Last nite we had an hour and a half drive home from visiting friends in the city and I spent the majority of the time contemplating the concept of what I eat it totally my choice. Seeing people who I perceive look better than I (slimmer, more fit) and once again thinking why do I struggle so much with this. It dawned on me that NO ONE MAKES ME EAT ANYTHING that I chose to eat. IT'S ME that makes the choice. Not since I was a kid was anyone telling me I had to eat a certain thing. Maybe that's where the trouble came in for me......I love knowing that I can eat WHATEVER I want which usually ends up being a binge on sugar BUT STILL.....it's my poor choice that has given me the end result that I currently am unhappy with - about 30 lbs too much weight.

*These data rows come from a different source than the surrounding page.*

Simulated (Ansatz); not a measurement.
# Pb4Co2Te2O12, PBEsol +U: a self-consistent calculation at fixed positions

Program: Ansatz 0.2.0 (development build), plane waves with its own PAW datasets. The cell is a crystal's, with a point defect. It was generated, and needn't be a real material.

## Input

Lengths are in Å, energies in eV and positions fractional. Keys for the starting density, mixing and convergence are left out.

I will blame my poor choices on just about anything so that I don't have to take responsibility for them. I have no willpower, I have 'issues', I am a sugar addict, blah, blah, blah.......
I want to try and focus on that thought......it is completely my choice what I will put in my mouth!!!
TAKE RESPONSIBILITY for your own choices!!!!
I know that I have the capabilities to do anything I really want to do, so why should this be an obstacle.
Remembering constantly - what I chose to eat is MY CHOICE so live up to it and I can be as healthy and fit as those people I envy if I just MAKE THE CHOICE!!
I AM MAKING THE CHOICE. I know each day will be different and will have it's struggles, but I am taking back my life and taking responsibility for it!!
Each day I will ask myself:
Did I eat healthy?
Did I exercise?
Did I spend time cultivating a strong self-worth?